Can a SWOT analysis help to grow your company’s sales with your original equipment manufacturer (OEM) customers? In fact, it can. The SWOT tool is extremely effective at identifying the roadblocks you need to remove in order to grow your company’s sales. So, how does the analysis work and what approaches should you take when looking to improve your relationships and grow your sales with your most important customers?
The SWOT Analysis and Your OEM Customers
To make this example as relevant as possible, we’ll approach it from the mindset of a company reviewing a group of equipment manufacturers in its market. The analysis will review the inherent Strengths, Weaknesses, Opportunities and Threats for all the manufacturers in a given market. By doing this, the company can then itemize its best strategies to increasing its revenue and growing its market share – both with the equipment manufacturers themselves, and perhaps with the manufacturer’s end-user customer base. So how can this tool help identify these opportunities?
In order to answer this aforementioned question, consider the following: If servicing end-user customers with technical support is a cost most equipment manufacturers can’t justify, then this weakness of theirs may be an opportunity for your company. Your team can capitalize on this by providing that service to those end-user customers on your OEM's behalf. Remember, the SWOT analysis is simply a tool. How you use it will ultimately determine how successful it is in helping to grow your business.

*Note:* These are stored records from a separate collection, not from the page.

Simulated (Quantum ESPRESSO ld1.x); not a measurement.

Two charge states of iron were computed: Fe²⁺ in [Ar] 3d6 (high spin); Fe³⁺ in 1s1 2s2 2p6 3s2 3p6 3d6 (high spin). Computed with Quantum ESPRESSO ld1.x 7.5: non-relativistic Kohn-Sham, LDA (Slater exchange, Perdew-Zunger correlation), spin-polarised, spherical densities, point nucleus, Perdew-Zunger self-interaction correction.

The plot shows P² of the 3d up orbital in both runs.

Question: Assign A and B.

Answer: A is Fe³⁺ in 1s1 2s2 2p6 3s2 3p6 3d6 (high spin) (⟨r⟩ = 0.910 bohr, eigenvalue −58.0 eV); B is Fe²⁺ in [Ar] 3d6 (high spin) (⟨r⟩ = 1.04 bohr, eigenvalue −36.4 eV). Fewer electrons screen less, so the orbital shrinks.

To read about how a SWOT tool can be used to improve your customer service, please go here.
The OEM Customer SWOT Analysis
1. Strengths
Start with the inherent strengths of the manufacturers in your market. What are their core competencies, their reputation in the market and how do their own customers see them? Are some recognized as innovators and market leaders? If so, how does this compare to those who are seen as market challengers and followers? Which equipment manufacturer is recognized as the market leader and what information does your company have about their machinery in the market? Answering these questions will focus your list on your customers' greatest attributes. Afterwards, you'll expand your list to include how the market as a whole sees the core competencies of these equipment manufacturers.
2. Weaknesses
Think of the weaknesses the manufacturers have that your company may be able to capitalize on. In this case, your ability to capitalize means your company can bring a value-added service to these companies. Focus your list on issues pertaining to the OEM’s size. Are they too big or too small? What kind of financing options do they provide their end-user customers? Are they flexible with financing, or difficult to deal with? Most original equipment manufacturers become so large that they end up losing touch with their market. Your company can use these weaknesses to its advantage by reducing the manufacturer's cost to service their end-user customers.
The opportunities portion of the analysis should build upon your list of weaknesses. In this case, you want to focus in on those weaknesses that your company can turn into opportunities. The aforementioned example of the OEM unable to justify the costs of technical support (for their end-user customers) is a perfect example of an opportunity for your company. In this case, your company may be able to provide that service on their behalf. This increases your business with the manufacture, while adding another revenue stream. Perhaps the equipment manufacturer isn't willing to stock ancillary parts and consumables to support their installed equipment base. Is this an opportunity for your company? It can be if you’re willing to provide those parts for the OEM to their own customers.
4. Threats
The threats portion of your SWOT analysis should be focused on existing and future threats facing these equipment manufacturers. These threats could be from competing industries and technologies, the manufacturer's own suppliers, or it could even include threats posed by the recent global financial crisis and its impact on equipment financing. Your list should also include the threats facing your company should it fail to act. If your company doesn’t act, what impact will it have on your own customer relationships and your company’s market share? Don’t ignore this last portion of the analysis; it’s an essential aspect of succeeding with the SWOT analysis.
Growing business with an original equipment manufacturer takes a considerable amount of time and effort. Because the sales cycles are long, dealing with manufacturers can be difficult. Reducing these cycles often involves going outside your immediate market. In some cases, that means expanding that market to include your customers’ customers.
Expanding your market might involve entering into a strategic partnership with an equipment manufacturer, one where you reduce their costs to service their customers, while increasing your business with those same end-users. It’s done all the time, in all kinds of industries, and it's something your company may be able to do as well.